In a democracy the prejudices normally associated with relgion, class and family are leveled not only in principle but also in fact. This follows naturally from the former statement concerning democratic man's dependence on his own faculties to discern what is good and bad, i.e., the dependence of democratic man on his own reason. In other words each man in a democracy is his own authority or in effect a self-governing body. Men who actively seek for an authority outside of their own reason will not find it within established tradition or that tradition as a tie to the ancient is no longer accessible for men who seek such an authority.
In other words, this does not mean that there is no access to ancient thought (e.g., the University) but that the promulgation of antique wisdom or authority in a democracy is not rooted in such a way that supports the illusion of pernamence hence the issue that antique wisdom or simply rootedness in tradition's inability to be established as a coercive structure (or an influenceing structure). But since very few democratic men school themselves in the use of reason beyond mere self-interest (self-interest which is supported by the regieme) they actually require an authority. Such a thought becomes particulary interesting when one considers Book II of the Republic, in particular the discussion between Socrates and Glaucon concerning the development of a city in speech (the city of sows).
The city of sows is according to Socrates -the true city- in which men have no other concern than there own bodily needs. The issue underlying this city in speech points to the distinction between what is natural and what conventional in our behavior and desires -- also what is the limit of convention based in nature. Rousseau takes nature to be the body and plausibly suggests that the body has relatively few needs and that it could not make man social or in need of other human beings in any significant or binding way. See Republic 369e-370a, and 372d-e for the possibility that Socrates agrees at least this far: the body has few needs and if it were all, we would be self-sufficient. Were we to apply art to the needs of the body we begin to speak in terms of human flourishing or fulfilment -- each can provide for himself, but one man can bring one art to greater perfection, so specialization and cooperation allow art to advance. But bringing an art to perfection is not enough to satisfy a human being; the city of sows is comically half-souled: its citizens lack any thymos, they kill their own babies and never seek luxuries because they realize that this would lead to war in the long run. The luxurious or feverish city is taken up by Socrates without much protest except to say that the former was the "true city" which means that cities can provide the body with what it needs and, if we did not have souls, the body would not need much. It is only because we have souls that are unsatisfied that we confuse the needs of the soul with the body and have to provide our body with so many things. This includes lovers and wives.
So the Republic also shows that human beings mistake the needs of the soul for those of the body.
Therefore, while the body only needs grain and vegetables to thrive, we try to feed the hunger in our soul with relish upon relish. Since relishes cost money, captialism thrives on this dissatisfaction of soul, as it encourages consumption of material goods and thereby enslavement to the market where you can buy these things and sell yourself to earn the money to buy more. Captialism is therefore a vicious circle, depriving the soul and feeding it ersatz nourishment. Only the rarest of individuals will recognize his true needs for what they are while still young and flexible in soul. Old regimes offered some world interpretation that resembled philosophy in hierarchical form if not content; they therefore provided some guidance or "pointed" towards philosophy. Today only the University can do so by preserving these old ways of thinking, and philosophy alongside them, and supporting withal the "illusion of permanence" which otherwise would have to be offered by the regime or not at all. The issue is then not explicitly limited to capitalism but democracy itself. In other words I want to emphasize the extent to which democracy and not merely capitalism is our cave, and hence the true nature of that which has to be overcome.

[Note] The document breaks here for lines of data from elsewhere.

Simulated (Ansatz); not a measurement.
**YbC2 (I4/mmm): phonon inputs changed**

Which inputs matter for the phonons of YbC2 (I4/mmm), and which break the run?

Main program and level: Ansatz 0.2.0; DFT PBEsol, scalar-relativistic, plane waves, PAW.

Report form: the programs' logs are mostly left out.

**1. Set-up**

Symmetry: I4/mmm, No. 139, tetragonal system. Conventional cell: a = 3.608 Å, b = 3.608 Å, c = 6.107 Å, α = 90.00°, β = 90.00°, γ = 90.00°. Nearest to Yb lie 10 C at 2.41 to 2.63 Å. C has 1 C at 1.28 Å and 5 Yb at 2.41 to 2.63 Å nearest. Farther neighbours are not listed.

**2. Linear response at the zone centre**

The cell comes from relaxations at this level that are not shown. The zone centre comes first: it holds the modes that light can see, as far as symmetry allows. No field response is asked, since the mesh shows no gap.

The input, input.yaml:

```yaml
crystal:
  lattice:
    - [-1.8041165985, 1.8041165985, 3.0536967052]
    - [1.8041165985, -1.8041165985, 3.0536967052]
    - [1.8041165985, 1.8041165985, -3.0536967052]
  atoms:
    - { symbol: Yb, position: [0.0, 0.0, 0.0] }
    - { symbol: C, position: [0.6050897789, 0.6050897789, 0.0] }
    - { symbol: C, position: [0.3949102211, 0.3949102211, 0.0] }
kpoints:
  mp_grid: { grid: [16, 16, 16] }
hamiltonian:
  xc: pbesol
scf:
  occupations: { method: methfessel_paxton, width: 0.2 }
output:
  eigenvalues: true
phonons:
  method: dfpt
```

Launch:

Now, in a democracy where men do not have recourse to a tradition should they require authority they will not find one rooted in tradition. On the one hand this opens up the problem stated at the beginning of the paragraph (no doubt what supports the moral authority of the majority given that a single man who doubts his own good or ends being unable to turn to a natural authority in himself turns to the only available power, i.e., the soveeriengty of the will of the people). On the other hand this appears to presuppose that men are not in the absolute sense connecting the idea of what is good with self-interest as an end which is good. Since even the self-interest about which they calculate--the ends--may become doubtful. Differently stated self-interest as an end which is supported by the regieme is not enough for some men (becomes a matter for doubt) and as such indicates that something else is needed which must exist (perhaps) independently from the regieme but necessarily supported by it. I suspect that this is the place for the University. The underlying implication is that very few men have the capacity to rely on their own faculties naturally in the fullest sense or that very few men are completely self-sufficent. In other words "The active presence of a tradition in a man's soul gives him a resource agains the ephemeral {or the prevailing passions which are subject to change easily from moment to moment} the kind of resource that only the wise can find simply within themselves."

All in democracy are equal and therefore apparently the opposite of slaves. However, as is always the case, the political model stamps its character into the souls of the citizens. Only this one does so invisibly, by destroying alternative ways of thought in the name of liberating its citizens. Although all are free to make their own decisions pertaining to their own life, collective action is absolutely necessary to secure these rights, maintain law and order, deal with foreign nations, etc. The modern democratic solution is, faute de mieux, the will of the majority (represened by the legislature, executive, and justice system with juries). By analogy this carries over into psychology. Each citizen claims to be independent and follow his own opinion when it comes to private life; we all are taught to take pride in being ourselves. However, we are also taught to be team players. Not only politics but daily life requires cooperation and therefore consensus of opinion. Someone has to accomidate someone else, and when all are considered equal, it would be the height of vainglory for a minority to ask the majority for a significant concession. They might beg but they could have no moral claim, "no sense of superior right." Unlike open tyrants, the majority rulers do not require you not to contradict their opinions. However, they break the "inner will to resist" by denying that anyone is or can be better than anyone else, and therefore that proud disdain of the masses can be more than pathology. More than its physical might, the majority dominates with its control of juries (and editorial columns, etc.) and therefore of the semblance of justice. This is the confusion of nature and convention. N.B., the necessity for men to have an unscientific admixture of "nature and convention" --e.g., responding to natural needs (desires etc.) by embracing conventional solutions (marriage for love, etc.) In any event, since no firm voices declare principles contrary to democracy, one of many possible and humanly constructed regimes appears to wield the only natural or possible claim to justice. No alternative remains visible within democracies, and democracy is therefore the only regime that does not somehow point beyond itself, or leave any sign to direct the wayward soul dissatisfied with its neighborhood but not knowing where to go.

Americans talk a lot about individual right, and in fact they admire and applaud nonconformity -- so long as it conforms to the content of dominant opinions. This is done by anticipating where public opinion is going next, or radicalizing what is already held to be true, flattering the masses that they are capable of free thought when in fact they merely roll about in the mud like pigs. One example suffices, i.e., that of Marxists, who decry captialist democracy and bourgeois vulgarity in the name of a proletarian revolution -- a radicalized version of the working man's desire for more respect and less work and the white collar man's guilt about those less successful than he. This only underlines the nature of a democractic prejudice -- the equal right of all to pleasure or "indolency of body" as Locke put it..

No one likes to believe that what he can see is limited by circumstances, no matter how easily he recognizes this effect in others.